APR is the cost of getting the loan, closing costs, interest rate, etc.
Lower APR is less expensive money.
Higher APR is more expensive money.
Pure and simple.
Shop the APR.
APR is the cost of getting the loan, closing costs, interest rate, etc.
Lower APR is less expensive money.
Higher APR is more expensive money.
Pure and simple.
Then after all that careful research, the closing attorney and title company tell you to "drop trau" and bend over the conference table
30-year fixed will be back close to 6% by fall or year-end . . .
Care to provide some evidence to support your assertion? I have a friend in the business who thinks otherwise.
Quote:
Originally Posted by rwally
"When you shop loans you should shop rates AND closing costs. BoA has a great no-lender-closing-cost loan available now that rocks da house."
The closing costs are factored into a higher interest rate. You're still paying them, they just don't show up on the GFE.

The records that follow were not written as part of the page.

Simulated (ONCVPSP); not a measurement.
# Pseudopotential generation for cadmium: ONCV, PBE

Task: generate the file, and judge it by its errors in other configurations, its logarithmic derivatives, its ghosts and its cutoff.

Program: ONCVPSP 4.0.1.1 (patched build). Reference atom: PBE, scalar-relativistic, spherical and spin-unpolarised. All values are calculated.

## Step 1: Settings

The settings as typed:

I just finished reviewing my GFE from BoA and I gotta tell ya, you're wrong. I have three competing deals side-by-side and BoA with their no-fee mortgage is flat out the best overall deal. The best overall rate of the three was 1/8 lower then BoA but the ROI is 12 years out. When you factor in the additional benefits derived from banking with them it becomes a no-brainer.
Interest rates have no place to go but up and they may go way up. China holds so much paper that when it makes a move rates will spike toward 9 or even 10%.
I am hoping the same thing will happen this year as it did last year. The rates peaked at the end of July at almost 6.9% and then tailed off and approached 6% at the end of the year. The FED is worried about housing and has acknolwedged this. If rates were to take off it would make things 1000 times worse and the FED won't let the housing market go into a housing depression (unless we are already there). For the first few months everyone expected the FED to cut and they didn't, now they expect the FED to raise and they won't, they will sit tight and HOPEFULLY cut by the fall.